Benchmark principles for A2J Tech

The State Courts in Washington established a set of guiding technology principles for the development and release of new technologies in the justice system. They are benchmarks that teams can use to evaluate their new idea, pilot, or even existing program with.

  1. Equitable access to the system, with technology enhancing (and not diminishing) opportunities to participate in the justice system. This tech-enabled participation should be usable, accountable, efficient, and transparent.
  2. Openness, Privacy and Safety. Tech should protect confidential information, and regulate access to it. It should ensure that information is controlled, and not introduced into the public domain without appropriate controls.
  3. Accountability and fairness: so that groups are monitoring how the technology is performing, and that it is not exacerbating harms or inequities.
  4. Maximizing public awareness and use: so that people know it exists, can discover and use it, and this is equitable among demographic groups.
  5. Usability: so that people can easily navigate it, go through its steps, and complete the user journey with support, low-cost and low-burden.
  6. Accessibility: so that people with different skills and physical facilities are able to use the tool equally
  7. Plain Language: so that it’s understandable to people who are not legal professionals, or who have limited reading skills.

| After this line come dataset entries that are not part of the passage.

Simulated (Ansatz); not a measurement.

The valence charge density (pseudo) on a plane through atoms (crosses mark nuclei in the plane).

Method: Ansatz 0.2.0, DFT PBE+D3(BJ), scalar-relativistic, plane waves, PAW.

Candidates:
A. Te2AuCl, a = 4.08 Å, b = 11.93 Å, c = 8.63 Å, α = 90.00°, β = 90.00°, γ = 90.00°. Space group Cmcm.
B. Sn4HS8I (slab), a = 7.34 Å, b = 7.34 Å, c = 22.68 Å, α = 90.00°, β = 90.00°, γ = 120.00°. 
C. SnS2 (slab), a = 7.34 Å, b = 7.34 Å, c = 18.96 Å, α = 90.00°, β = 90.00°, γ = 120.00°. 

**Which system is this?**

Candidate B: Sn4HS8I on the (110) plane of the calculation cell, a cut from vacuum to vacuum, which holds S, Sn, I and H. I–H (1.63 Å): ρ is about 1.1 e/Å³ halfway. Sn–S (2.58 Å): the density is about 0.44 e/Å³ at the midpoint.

  8. Cultural Responsiveness: so that it treats people, even with different value systems and cultural norms, with dignity and respect — and doesn’t inadvertently harm or exclude them.
  9. Enhancing Human Interaction: so that the system is still humane, responsive, and empathetic — and the ‘human touch’ is not lost even with more technology involvement
  10. Language Access: so that people with limited English Proficiency are still able to access and use it.